Fairness Doctrine Redux?

It comes as no surprise that Senator Charles Schumer (D-N.Y.), perhaps the most partisan politician in America, has indicated his support for a reinstatement of the Fairness Doctrine.  Neither is there any surprise in the reasoning he conjures up for the purpose.

As he told Fox News last week: “The very same people who don’t want the Fairness Doctrine want the FCC [Federal Communications Commission] to limit pornography on the air.  I am for that….  But you can’t say, ‘government hands off in one area’ to a commercial enterprise but you are allowed to intervene in another.  That’s not consistent.”

A piece published here in August (Conservatives and the Media) warned conservatives of the danger in promoting governmental restrictions on indecent speech because it would undermine their efforts in opposition to governmental restrictions like the Fairness Doctrine.

“Through [his] Media Research Center," it said, "[Brent] Bozell is mobilizing his troops to fight against the … [Fairness Doctrine], but because of the pro-regulation stance of his Parents Television Council there are real questions about how much credibility his anti-Fairness Doctrine activities will have.”
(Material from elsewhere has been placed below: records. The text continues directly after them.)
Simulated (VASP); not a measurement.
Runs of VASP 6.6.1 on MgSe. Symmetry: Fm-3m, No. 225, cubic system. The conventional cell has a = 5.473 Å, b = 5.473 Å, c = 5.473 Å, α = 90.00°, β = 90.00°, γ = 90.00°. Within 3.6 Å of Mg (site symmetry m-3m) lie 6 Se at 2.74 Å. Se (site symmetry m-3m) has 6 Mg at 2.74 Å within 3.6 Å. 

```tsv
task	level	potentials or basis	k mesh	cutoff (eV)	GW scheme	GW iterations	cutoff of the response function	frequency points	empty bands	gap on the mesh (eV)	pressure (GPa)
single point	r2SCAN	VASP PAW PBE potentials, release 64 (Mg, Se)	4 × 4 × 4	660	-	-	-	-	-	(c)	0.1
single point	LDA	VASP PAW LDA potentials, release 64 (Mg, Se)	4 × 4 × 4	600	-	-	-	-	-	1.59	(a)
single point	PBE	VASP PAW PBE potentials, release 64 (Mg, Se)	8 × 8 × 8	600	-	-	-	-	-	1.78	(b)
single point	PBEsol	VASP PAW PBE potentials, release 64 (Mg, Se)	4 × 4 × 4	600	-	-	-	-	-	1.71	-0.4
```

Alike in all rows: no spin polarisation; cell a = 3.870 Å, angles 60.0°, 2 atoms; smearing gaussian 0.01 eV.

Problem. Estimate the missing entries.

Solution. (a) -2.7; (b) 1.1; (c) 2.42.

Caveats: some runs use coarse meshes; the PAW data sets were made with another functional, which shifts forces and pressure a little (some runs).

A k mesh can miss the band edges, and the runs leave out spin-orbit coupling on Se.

Senator Schumer’s comments breathe  a kind of Frankensteinian life into that warning.  Moreover, there is both a logical and precedential plausibility to what he says.  If government can regulate some kinds of speech, why can’t it regulate other kinds of speech?

The simplest and best answer to that question, of course, is that government shouldn’t be regulating any kind of constitutionally protected speech — a point that Senator Schumer is smart enough to understand but not honorable enough to acknowledge.

For all the talk of it, the view from here is that it is unlikely that, in the end, Democrats and “progressives” will push for reinstatement of the Fairness Doctrine per se — just too much trouble to promote the thing openly.  More likely they will try to find another, more opaque way of accomplishing the same result.

As reported in Broadcasting & Cable, Senator Benjamin Cardin (D-Md.) may have inadvertently suggested as much.  “Asked if he would support reimposition of the rule, which was jettisoned as unconstitutional in 1987 and is credited with the rise of conservative talk radio, Cardin did not rule out some review of media coverage.  ‘I don’t think we’re going to get to it in the manner in which you are explaining it,’ he said.  ‘I think we do look at making sure that our system is not biased….’”

Conservatives and the Media

For maybe 50 years, self-described conservatives have been alienated from the dominant U.S. media — the Big Three TV networks, big-city newspapers, the national newsweeklies.  This alienation of a group that comprises as much as a third of the electorate has provided opportunities for such as talk radio companies, and the FOX News Channel, to pick up the pieces.

And even on the Internet conservatives are having success.  They may not have the political influence on the Republicans that the “netroots” have on the Democrats, but websites like the Drudge Report and Real Clear Politics are highly influential and display a clearly discernible right-of-center profile.

With this kind of success — owing entirely to the marketplace and deregulation — one would think that conservatives would be very chary about doing anything that might invite government control over media content.  And perhaps some are, but the loudest voices belong to those whose actions and agenda invite precisely this.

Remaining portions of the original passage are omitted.